On a side note: If you are the offending party, you are the one who threw the first spear (returned or not)– or maybe they just think you threw a spear at themdrop what you are doing and seek grace and forgiveness. “Therefore if you are presenting your offering at the altar, and there remember that your brother has something against you, leave your offering there before the altar and go; first be reconciled to your brother, and then come and present your offering.” Matthew 5:23,24

Why you? Why me?

We are (or should be) already be living and working in partnership with Christ.  Because of that intimacy, the Holy Spirit is able to fill and flow unhindered in our lives.  He enables and empowers.  If they were partnering with Christ, they would NOT be throwing spears. 

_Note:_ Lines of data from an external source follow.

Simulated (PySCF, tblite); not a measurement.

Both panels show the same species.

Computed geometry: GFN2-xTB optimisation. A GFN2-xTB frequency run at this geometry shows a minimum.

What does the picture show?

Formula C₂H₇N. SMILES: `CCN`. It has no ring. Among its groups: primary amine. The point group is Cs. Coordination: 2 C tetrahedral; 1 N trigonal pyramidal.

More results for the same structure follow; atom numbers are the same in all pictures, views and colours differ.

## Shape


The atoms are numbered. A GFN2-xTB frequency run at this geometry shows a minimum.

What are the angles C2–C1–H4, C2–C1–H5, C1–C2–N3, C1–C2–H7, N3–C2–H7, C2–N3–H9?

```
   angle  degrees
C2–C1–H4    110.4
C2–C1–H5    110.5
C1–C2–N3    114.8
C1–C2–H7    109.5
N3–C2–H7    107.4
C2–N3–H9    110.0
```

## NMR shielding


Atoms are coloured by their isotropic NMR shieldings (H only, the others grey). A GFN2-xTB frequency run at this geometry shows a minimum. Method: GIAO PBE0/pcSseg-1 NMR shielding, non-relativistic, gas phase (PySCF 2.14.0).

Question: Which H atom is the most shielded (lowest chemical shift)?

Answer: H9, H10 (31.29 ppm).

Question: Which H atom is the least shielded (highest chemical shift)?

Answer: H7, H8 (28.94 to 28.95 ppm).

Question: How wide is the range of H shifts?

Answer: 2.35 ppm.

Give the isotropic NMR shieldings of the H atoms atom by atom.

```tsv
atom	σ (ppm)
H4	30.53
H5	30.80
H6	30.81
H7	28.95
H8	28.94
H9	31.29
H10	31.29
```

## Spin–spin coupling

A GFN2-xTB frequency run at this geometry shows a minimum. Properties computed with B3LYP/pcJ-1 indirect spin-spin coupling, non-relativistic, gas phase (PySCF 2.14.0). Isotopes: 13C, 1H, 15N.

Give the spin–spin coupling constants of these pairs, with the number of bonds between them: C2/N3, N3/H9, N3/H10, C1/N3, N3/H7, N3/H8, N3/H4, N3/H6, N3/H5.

So, as those who have been chosen of God, holy and beloved, put on a heart of compassion, kindness, humility, gentleness and patience; bearing with one another, and forgiving each other, whoever has a complaint against anyone; just as the Lord forgave you, so also should you. Beyond all these things put on love, which is the perfect bond of unity.  Colossians 3:12-14

Forgiving is what people overwhelmed by the amazing grace of God do!

Be kind to one another, tenderhearted, forgiving each other, just as God in Christ also has forgiven you.  Ephesians 4:32

Be merciful, just as your Father is merciful.  Luke 6:36

Stop and let the last part of 1 John 4:17 seek in.  “As He is, so also are we in this world.”  That needs to define everything we do, especially being gracious, merciful and forgiving.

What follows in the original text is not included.